What Is The Significance Of Filing A Petition For Dissolution Of Marriage As It Relates To Assets And Liabilities?

According to FS 61.075(7), the cut-off date for determining marital assets and liabilities is the date of filing, unless there is a written agreement otherwise. So, if you are concerned that your spouse may acquire debt for which you will become liable, filing the petition will establish the date where that cannot happen. All assets and liabilities acquired after the cut-off date will be considered non-marital for divorce purposes.

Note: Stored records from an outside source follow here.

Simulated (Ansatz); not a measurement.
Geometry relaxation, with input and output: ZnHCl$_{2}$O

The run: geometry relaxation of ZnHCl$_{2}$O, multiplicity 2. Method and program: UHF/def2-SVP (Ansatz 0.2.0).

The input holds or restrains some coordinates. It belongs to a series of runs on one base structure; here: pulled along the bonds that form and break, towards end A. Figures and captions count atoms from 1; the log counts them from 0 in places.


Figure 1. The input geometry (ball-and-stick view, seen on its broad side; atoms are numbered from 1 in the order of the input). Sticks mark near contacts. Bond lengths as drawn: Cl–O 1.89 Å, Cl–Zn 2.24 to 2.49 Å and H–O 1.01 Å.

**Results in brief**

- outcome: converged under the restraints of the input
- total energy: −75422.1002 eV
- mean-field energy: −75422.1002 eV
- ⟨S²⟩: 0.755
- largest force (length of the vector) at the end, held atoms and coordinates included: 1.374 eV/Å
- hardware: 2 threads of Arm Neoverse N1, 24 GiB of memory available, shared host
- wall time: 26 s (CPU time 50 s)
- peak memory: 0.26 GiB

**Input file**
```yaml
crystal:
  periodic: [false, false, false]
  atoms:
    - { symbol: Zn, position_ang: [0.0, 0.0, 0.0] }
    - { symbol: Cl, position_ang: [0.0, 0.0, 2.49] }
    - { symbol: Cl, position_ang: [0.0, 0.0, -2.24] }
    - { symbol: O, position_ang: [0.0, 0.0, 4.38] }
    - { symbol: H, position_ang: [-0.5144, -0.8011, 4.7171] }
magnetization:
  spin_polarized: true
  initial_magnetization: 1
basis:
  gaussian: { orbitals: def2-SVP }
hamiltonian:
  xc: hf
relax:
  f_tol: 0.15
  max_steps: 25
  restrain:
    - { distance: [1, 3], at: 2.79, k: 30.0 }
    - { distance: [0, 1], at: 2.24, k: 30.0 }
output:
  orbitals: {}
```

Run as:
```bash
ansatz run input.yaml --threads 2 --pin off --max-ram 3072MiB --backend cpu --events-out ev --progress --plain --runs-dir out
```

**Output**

But be warned: the creditor, whose money has been borrowed, will still consider after-acquired debts to be the liability of the account holder. In the divorce, the court can order one spouse to be ultimately liable for a debt, but the creditor will come after the account holder for payment, regardless of the court’s ruling. That is why it is essential to ze creditor accounts when your spouse has access to those accounts. If that cannot be accomplished in time, to preserve your credit you will be placed in a situation where you will want to assume the debt while getting some credit elsewhere.

Remember these three situations are financially equal: 1) All assets are sold and used to pay off all the debts, with the remaining balance equally divided; 2) All assets and all debts are awarded to one spouse, and that spouse pays to the other ½ of the net value of the assets minus the debt; 3) Each spouse takes some assets and some debts, the total of each’s net worth being equal. In all of the above examples we are dividing the marital assets and debts, but any debt acquired after the date of filing will be left out of the equation and awarded to the spouse that acquired it.